I’ve written a chapter about the World Intellectual Property Organization (WIPO) in a new report entitled “Global Information Society Watch” published by the Association for Progressive Communications (APC) and (iTeM). Besides WIPO, the report includes a number of other articles about global policy-making institutions such as ICANN, ITU, UNESCO, and UNDP. The report officially launches next Tuesday in Geneva as part of the WSIS-IGF-related activities over the next two weeks.
In the article, I argue that new leadership is needed at WIPO in key positions, like the chairmanship of WIPO’s copyright committee. The WIPO delegates themselves must hold WIPO accountable for its actions, by refusing to re-elect leaders who consistently ignore the explicit instructions of the WIPO General Assembly to pursue their own agenda. The proposed Broadcasting Treaty could not be a better example – where the WIPO General Assembly has told the WIPO Copyright Committee Chair Jukka Liedes that the proposed Broadcasting Treaty should be a “signal-based” approach, which still protects broadcasts from theft without creating a new set of exclusive rights. Yet Liedes continues to draft the proposals for the treaty with his preferred approach of creating new intellectual property rights for broadcasting companies.
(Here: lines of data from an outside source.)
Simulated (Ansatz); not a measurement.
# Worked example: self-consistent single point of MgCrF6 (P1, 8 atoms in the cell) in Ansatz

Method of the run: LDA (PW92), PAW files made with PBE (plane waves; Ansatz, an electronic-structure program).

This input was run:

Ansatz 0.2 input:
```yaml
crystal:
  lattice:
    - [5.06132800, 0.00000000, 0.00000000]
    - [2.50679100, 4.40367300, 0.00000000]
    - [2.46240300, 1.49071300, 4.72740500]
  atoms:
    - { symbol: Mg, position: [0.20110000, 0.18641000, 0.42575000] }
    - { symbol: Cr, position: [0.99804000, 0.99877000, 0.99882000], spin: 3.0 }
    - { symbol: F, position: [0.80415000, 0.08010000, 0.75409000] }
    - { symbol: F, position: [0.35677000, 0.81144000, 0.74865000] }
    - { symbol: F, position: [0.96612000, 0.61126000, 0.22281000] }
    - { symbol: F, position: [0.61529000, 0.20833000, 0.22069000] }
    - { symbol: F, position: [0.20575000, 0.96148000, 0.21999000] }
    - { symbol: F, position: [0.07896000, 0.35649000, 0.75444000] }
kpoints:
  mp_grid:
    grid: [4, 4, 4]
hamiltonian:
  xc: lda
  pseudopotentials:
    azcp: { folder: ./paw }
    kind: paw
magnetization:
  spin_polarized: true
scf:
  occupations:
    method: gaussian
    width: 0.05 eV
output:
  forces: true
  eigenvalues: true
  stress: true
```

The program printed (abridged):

My final recommendation and conclusion about what WIPO needs to better protect the global public interest:
“5.2.5 Greater oversight and accountability from the UN
If WIPO were more financially dependent upon the UN to carry out its work programme, its work programme would be more closely aligned with the UN’s humanitarian objectives. It is time that UN officials realise what has been going on at WIPO in the UN’s good name for the last fifteen years. The UN will also have to rein in WIPO and make it more accountable to the global public interest for WIPO to gain any legitimacy in international treaty-making. As long as WIPO’s budget is entirely independent from the UN, the UN will have little means of holding it accountable to the global public interest. As long as WIPO’s funding continues to come from major intellectual property holders, the objectives of those industries will continue to be promoted at WIPO. The UN and its member states must together reform WIPO to more accurately reflect the global public interest.”